A post-dinner chat turned into a very solid conversation. I don’t know how you managed to put away your iPad and have a break from your homework. I realise you are very busy being in your last year of high school with all your sport and musical activities!

But the conversation was for me an eye-opener, as I hope it was for you. 

As you may recall, the subject we were discussing was most intriguing and after so many years after the death or assassination of John Kennedy, who was President of the United States, it is rather strange that we are still discussing who did it. 

Much has been written and published and investigated, and as we concluded in our discussion, we are not much closer to finding who in fact did it. 

And there is the other big question: why did it happen?

It is not my intention to offer solutions or answers but what I discovered was your interest in history. At your age and in an age when current affairs, as presented on Channel X or Y, take over our life  and limit our interest  to ‘anything current ’, otherwise you will be judged and classified as ancient, it was even more fascinating to find a teenager interested in the past, even in  the recent past. 

I find it rather unfortunate that you know of so many gory details about that incident. You explained that in your history class you are doing an in-depth study of special events, to assist you to reach a decision about the why and the who?

And the whole episode turns out to be a Hitchcock whodunnit movie! Which is fair enough, as we are always so keen to find the truth of the matter. Not just about Kennedy’s assassination but also about the reason behind the election of Hitler or the emergence of Mao Zedong as leader of the Communist Party of China… In fact, you can well extend it to: why do things happen the way they do?

Not easy questions to answer.

Truth is like history, a very flexible entity. You can interpret it the way it fits your feelings, your politics or ideology

It does not require a yes/no answer or to select one from a multiple choice test.  Reality is more complicated than that.

No easy and straightforward answers.  Political assassinations are as old as Julius Caesar and beyond and since. And if you study the history of the times and get some assistance from Shakespeare’s play and Cicero’s Orations against Mark Anthony, you may get some glimpses of complicated answers.   

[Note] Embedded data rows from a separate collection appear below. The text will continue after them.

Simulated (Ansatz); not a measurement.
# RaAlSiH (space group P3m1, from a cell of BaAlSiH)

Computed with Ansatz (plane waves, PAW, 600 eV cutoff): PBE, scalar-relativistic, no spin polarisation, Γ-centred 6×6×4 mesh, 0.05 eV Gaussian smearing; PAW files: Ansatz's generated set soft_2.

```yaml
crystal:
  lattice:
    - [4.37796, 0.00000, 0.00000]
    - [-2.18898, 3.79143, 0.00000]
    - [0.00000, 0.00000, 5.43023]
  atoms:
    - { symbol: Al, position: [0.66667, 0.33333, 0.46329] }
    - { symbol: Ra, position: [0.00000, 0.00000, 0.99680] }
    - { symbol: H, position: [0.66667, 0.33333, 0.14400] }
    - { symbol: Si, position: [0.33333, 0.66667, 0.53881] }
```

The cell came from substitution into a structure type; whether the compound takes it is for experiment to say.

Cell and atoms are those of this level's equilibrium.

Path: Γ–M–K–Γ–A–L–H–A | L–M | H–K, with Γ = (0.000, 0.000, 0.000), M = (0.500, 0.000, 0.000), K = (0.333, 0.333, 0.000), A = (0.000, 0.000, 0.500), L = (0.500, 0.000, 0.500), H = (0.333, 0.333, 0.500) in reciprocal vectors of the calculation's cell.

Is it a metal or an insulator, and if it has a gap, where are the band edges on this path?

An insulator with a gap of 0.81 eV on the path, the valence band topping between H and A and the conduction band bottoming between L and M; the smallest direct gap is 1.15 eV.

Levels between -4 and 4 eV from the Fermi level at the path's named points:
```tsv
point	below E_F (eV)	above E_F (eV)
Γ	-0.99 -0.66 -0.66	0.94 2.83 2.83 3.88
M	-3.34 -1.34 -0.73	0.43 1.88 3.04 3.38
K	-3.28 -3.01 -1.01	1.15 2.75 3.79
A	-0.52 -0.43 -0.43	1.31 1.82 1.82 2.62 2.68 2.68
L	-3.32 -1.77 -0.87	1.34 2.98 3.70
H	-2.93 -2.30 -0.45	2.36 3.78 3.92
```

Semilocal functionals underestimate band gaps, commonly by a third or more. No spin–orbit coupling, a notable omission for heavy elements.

What you may surely arrive at is one thing: the complexity of life. That when all is said and done and when you get to know all these facts and figures is to reach the conclusion that life is a mystery.

Even to get to the bottom of one issue is virtually impossible. Historians are still arguing on the beginning of World War II, and the death of Socrates, and about so many past and recent events.

These ‘episodes’ in history keep many PhD students and a number of writers and researchers busy in their jobs. We the laypersons find it also fascinating to research causes and results and putting the  pieces of the jigsaw puzzles of life together.

It is fascinating. However, it is an unending story.

There is a general belief that truth will make you free.

I believe that the one who first said it was referring to some metaphysical or moral truth, not factual or worldly  truth. 

Truth is like history, a very flexible entity. You can interpret it the way it fits your feelings, your politics or ideology.  And in so doing it becomes ‘your’ truth and through your research and study and arguments you can strengthen the fact that “after careful study I cannot but conclude that…”

That’s your prerogative. However, do keep in mind that the other fellow on the other side of the table may hold a different opinion and she can justify her position as you can yours.

Such situations may lead to ‘confusion worse confounded’: it may lead you to explore and  discover, not just about issues  and events but also about individuals and how the universe is composed not on agreements only but many conflicts of ideas, of methods, plans,  ambitions,  ideologies, etc.  

The  German philosopher Kant  used to  look at the night sky and wonder. “Two things fill me with awe and wonder,” he wrote. “The more steadily we look upon them: the starry heavens above me and the moral law within me.”

If he lowered his vision to lower horizons  and concentrated on life and its complexities he would  have discovered more reason to stop and be amazed at the wonder and the mysteries of... what goes on… on earth!